The Salvation Army is asking Terrace city council for support in becoming the primary food bank here, instead of the Terrace Churches Food Bank which currently holds that designation.
It would mean the Salvation Army and not the Terrace Churches Food Bank would receive cash donations and care packages from Safeway, proceeds from food bank drives, coupons to distribute and surplus shipments of food from large companies through the provincial Food Banks BC umbrella organization.
The request from The Salvation Army arises from concern about the churches food bank summer closure and the amount of hours each month it is open otherwise.
“We believe that the need for food banks is just as great, if not greater, during the summer months when children are not in school,” read a letter from Salvation Army Captains Jim and Deb VanderHeyden which was discussed at last night’s council meeting.

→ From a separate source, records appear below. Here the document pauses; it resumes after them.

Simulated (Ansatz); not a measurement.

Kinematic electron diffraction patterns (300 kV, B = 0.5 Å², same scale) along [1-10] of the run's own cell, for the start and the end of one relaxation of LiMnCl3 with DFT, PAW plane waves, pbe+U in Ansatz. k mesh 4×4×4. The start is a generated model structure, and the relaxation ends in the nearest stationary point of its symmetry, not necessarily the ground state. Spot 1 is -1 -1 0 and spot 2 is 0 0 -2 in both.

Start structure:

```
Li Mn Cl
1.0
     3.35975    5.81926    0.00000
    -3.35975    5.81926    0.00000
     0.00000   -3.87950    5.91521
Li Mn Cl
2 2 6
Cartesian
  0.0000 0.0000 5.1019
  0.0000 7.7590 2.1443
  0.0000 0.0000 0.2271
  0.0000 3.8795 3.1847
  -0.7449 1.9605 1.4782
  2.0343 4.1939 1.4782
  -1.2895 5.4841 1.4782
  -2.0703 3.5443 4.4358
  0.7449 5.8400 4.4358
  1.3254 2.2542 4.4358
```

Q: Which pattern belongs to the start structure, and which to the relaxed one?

The Terrace Churches Food Bank is open two hours a day for four days in a row each month, closing July, August and September.
The letter also questioned the Terrace Churches Food Bank position that a soup kitchen at the All Nations Centre and the availability of community gardens provide sufficient support during the summer months.
The Salvation Army proposal would have it operate the food bank year round under a community board which would include churches food bank representatives.
Council was also given a letter from John Wiebenga, president of the Terrace Churches Food Bank, to the Salvation Army, where he responds to the concerns.
In that letter, Wiebenga writes that the board, volunteers and past executives agreed that there is not the same demand for the food bank during the summer months and the programs that are in place work for this community.
The churches food bank also offered to support the Salvation Army in expanding its own food bank during the summer by passing along food it does receive from Food Banks BC.
In discussion, councillor James Cordeiro said the issue is something that should be decided by Food Banks BC, not city council.
“I don’t think it’s our place to be the arbiter between two social service agencies,” he said.
“They are the funders, they are the ones managing it, so if they see a deficiency, then they should decide about it.”
Councillor Brian Downie said that the Terrace Churches Food Bank has a long history of service to the community, and it would be good to hear its side.
“We don’t want to be the arbiter, but maybe we can help bring the parties together,” he said.
Councillor Sean Bujtas agreed.
Cordeiro said it is fine if council wants to hear the other side, but he added “I’m not sure that council should be the platform for two organizations to hear the disputes between each other.”
Councillor Lynne Christiansen agreed.
“Maybe it isn’t our place to write a letter, but when we’ve heard one side of it, I think we should hear the other side of it,” she said.
Council unanimously agreed to request an appearance by the Terrace Churches Food Bank at a later council meeting.